Is TXV required when an appropriate piston/orifice is used

air-conditioningenergy efficiencyhvac

I had a Goodman GSX140181 1.5 Ton 14 SEER Air Conditioner R-410A installed with a Goodman CHPF3636B6 3 Ton Horizontal A Evaporator Coil installed by a contractor. It came as a kit, along with a Goodman TX2N4A Kit 1.5-2 Ton R-410A Thermal Expansion Valve. Note that it's a 3T evaporator and a 1.5T condenser. That's the way the kit came, and it was priced well, so although the tonnage is different, it was sold as a kit, to be installed together, and was supposedly the way the manufacturer intended for 1.5T worth of cooling to be delivered.

The contractor installed the system and it's cooling nicely, but later I found out that he did not install the TXV (it's still in the box, in the attic). When I asked, he said it was not necessary because he used the piston/orafice that was shipped with the condenser unit. I saw that piston, which was in a bag, stapled to the condenser unit.

Although the system is cooling fine, and I'm getting about a 12 to 14 degree F temperature drop, I'm wondering about efficiency, long-term reliability, warranty, etc.

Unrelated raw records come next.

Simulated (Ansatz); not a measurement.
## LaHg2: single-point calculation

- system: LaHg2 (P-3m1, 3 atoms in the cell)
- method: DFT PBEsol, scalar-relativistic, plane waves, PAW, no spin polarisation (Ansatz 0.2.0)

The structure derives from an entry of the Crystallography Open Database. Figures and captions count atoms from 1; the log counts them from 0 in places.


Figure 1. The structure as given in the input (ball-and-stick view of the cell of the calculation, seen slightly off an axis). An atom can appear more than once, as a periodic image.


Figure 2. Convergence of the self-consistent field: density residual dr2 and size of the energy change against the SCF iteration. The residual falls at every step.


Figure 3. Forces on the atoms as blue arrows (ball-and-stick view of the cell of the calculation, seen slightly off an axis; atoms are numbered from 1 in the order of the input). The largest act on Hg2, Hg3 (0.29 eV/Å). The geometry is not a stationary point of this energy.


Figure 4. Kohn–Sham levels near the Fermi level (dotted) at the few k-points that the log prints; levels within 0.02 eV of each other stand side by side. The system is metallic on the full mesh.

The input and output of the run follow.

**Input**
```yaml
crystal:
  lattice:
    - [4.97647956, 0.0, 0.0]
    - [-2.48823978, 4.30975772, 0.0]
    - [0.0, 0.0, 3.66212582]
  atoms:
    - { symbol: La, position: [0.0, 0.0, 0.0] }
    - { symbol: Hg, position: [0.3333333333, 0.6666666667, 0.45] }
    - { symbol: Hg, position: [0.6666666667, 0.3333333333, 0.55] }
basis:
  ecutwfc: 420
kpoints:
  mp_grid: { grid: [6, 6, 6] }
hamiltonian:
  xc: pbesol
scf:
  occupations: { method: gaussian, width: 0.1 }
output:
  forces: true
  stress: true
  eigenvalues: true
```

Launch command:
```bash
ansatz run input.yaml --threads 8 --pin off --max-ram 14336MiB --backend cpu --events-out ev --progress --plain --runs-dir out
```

What's the difference between a TXV install versus an installation with the appropriately sized piston? Will it effect efficiency, reliability, warranty, or anything else? Is it worth the trouble to evacuate, install the TXV, and recharge?

Best Answer

I believe he used an orifice, the correct size orifice will function fine in the system but the txv may be able to increase the efficiency. An orifice just meters the flow of refrigerant, the txv actually regulates the flow or throttles the refrigerant to maintain a constant temp in the evaporator. Yes a larger evaporator is quite common you would never want a smaller one but larger will be fine as long as it is not icing up. I have done both and had both. orifice controlled less possible failures as 1 less active component, TXV slightly lower cost to run but usually cost more up front. If you wanted the txv in the system we would recover the refrigerant into a tank that’s a bit bigger than any bags I have seen, remove the orifice install the txv place the control bulb on the return side of the evaporator solder back up pump down and recharge the system with the refrigerant that was removed. It can take the better part of a day and I usually use the orifice on low seer machines (below18) and would in this case because your coil is larger you may not recoup the extra cost.